We spent Tuesday with the Edge working group to discuss architectural issues across tens or hundreds of regions. There were two solutions up for debate.
The first was to write a layer in between the application and the database that attempts to be smarter about data replication in edge-specific deployments. Several people in the room were hesitant to pursue this approach, especially since it requires domain-specific knowledge about SQL and low-latency replication in general.
The second approach was to use federation as a way to provide the appearance each independent region was part of the same deployment without replicating data. James Penick drew out the specific approach they use at Oath. Using federation also fits nicely with the work we'll be doing in that area moving forward. Federated improvements for edge deployments are going to be reusable for public, private, and hybrid deployments, allowing more bang for our buck across use-cases.
JSON Web Tokens
We revisited a specification detailing this work, which we've carried forward the last couple of cycles. In Dublin, we needed more clarity on why exactly we want to use JWTs, especially since we already support a non-persistent token format. There are two specific use-cases for implementing JWT support. First, it offers a backup solution to Fernet. Second, it allows for better support for validation-only keystone servers due to asymmetric encryption or signing.
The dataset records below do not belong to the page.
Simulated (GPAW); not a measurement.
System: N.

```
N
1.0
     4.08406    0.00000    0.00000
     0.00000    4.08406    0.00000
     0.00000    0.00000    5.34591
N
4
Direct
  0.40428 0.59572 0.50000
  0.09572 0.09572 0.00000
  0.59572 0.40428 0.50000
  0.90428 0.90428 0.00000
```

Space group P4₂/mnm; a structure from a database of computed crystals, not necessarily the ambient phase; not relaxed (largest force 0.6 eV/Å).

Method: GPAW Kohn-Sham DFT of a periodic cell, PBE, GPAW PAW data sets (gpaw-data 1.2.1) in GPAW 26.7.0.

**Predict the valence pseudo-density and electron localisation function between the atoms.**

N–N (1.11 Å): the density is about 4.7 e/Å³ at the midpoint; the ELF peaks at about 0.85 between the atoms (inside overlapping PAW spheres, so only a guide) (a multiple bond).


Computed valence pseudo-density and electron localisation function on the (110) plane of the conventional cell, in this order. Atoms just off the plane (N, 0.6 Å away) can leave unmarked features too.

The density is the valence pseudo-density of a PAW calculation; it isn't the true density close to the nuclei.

Since public key encryption and signing keeps the private key on the initial host, operators can sync public keys to keystone servers used only to validate tokens. Compromised read-only keystone servers wouldn't result in bad actors crafting tokens to use in other regions. We walked through the key setup and rotation strategy, mainly noting the differences based on asymmetric versus symmetric. The other significant detail from the discussion is that the libraries that support JWE (the JWT equivalent to Fernet) tokens are not compatible with OpenStack licensing. Libraries compatible with OpenStack licensing only support JWS tokens, which didn't seem to be a concern since keystone supports Fernet. Deployments concerned about sensitive data in token payloads should continue to use Fernet tokens. We also plan on using big red stickers to warn users that payloads are an internal implementation detail. Anyone relying on that information accepts the risk of being broken if payloads change for any reason.
I've updated the specification with details from the session.
I noted earlier that nearly all the discussion here was specific to services adopting the new model. We went through things that changed since the Vancouver summit and walked through usage examples. I took five main things away from these sessions throughout the week.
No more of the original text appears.